Thursday, June 09, 2011

What if it was more than a love tap?

The most random incidents get you thinking about life, I realized today...


So, I was "love-tapped" by a truck as I was walking to Rite-Aid. Yes. Big truck, little me. Luckily, a) the truck was in the driveway and was just going along and b) I was walking b/c pedestrians had the right away and the driver was looking the other way before pulling out & didn't realize I was still partially in front of her vehicle until she heard the squeak of terror from me. She bumped my left side and it hurt for like a few seconds, but I was ok :) I waved to her to let her know that I was ok. 


Anyway, I'm sure it's happened to a bunch of people before, but I did think: Wow, what would've happened if she was barreling out of the driveway and instead of giving me a love-tap, she made a Katie-pancake? 

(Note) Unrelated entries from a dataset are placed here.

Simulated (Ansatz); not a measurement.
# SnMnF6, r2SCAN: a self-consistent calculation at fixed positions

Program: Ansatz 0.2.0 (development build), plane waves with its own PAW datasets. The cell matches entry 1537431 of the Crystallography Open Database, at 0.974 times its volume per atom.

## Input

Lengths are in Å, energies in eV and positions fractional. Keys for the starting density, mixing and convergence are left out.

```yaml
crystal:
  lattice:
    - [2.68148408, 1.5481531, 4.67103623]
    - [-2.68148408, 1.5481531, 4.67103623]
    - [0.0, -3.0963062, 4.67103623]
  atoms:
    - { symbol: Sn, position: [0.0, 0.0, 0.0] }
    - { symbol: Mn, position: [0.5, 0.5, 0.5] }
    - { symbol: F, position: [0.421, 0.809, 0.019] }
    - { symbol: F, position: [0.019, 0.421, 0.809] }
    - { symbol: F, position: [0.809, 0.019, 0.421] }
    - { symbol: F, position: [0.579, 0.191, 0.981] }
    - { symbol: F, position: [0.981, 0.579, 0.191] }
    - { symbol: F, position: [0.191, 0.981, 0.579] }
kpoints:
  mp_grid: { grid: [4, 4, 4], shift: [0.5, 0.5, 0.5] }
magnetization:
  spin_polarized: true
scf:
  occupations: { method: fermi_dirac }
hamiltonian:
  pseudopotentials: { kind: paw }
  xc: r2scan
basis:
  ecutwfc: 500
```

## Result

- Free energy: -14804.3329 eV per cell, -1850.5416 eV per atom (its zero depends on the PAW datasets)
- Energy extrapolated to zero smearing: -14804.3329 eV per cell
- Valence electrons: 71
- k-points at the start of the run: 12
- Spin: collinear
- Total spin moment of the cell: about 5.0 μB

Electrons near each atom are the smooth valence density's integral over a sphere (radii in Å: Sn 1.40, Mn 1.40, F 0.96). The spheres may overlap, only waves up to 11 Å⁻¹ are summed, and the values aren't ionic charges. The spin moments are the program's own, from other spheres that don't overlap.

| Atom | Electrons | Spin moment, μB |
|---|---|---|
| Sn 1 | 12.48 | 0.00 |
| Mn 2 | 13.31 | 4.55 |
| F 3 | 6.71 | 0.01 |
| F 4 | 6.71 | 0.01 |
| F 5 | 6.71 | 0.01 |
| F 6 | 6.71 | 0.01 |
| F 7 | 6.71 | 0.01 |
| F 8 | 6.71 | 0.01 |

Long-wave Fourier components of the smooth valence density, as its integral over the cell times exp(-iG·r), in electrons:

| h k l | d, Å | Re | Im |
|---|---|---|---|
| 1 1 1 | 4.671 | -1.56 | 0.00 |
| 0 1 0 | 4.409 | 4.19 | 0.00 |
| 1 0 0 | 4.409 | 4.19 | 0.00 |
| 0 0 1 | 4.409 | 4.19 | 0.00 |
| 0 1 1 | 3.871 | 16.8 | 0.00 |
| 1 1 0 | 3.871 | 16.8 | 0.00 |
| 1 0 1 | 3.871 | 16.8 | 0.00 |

Well, first of all, I would've beat Dr. Grandin to heaven (assuming she comes to know Christ at some point)  which is sort of weird to think about because she's old. 
Second of all, I am glad that I have an app in my phone that lets me put in my emergency contact information. 
Third of all, it would be sort of ironic for my doctors since I was just at an appointment.... 


I think what naturally happens after a true brush with death or a 'wow, that could've been a brush with death if the circumstances were different' is we don't take life for granted. Even the small things like being able to dig into a bowl of yummy cookies and cream ice-cream after coming home from a warm walk :)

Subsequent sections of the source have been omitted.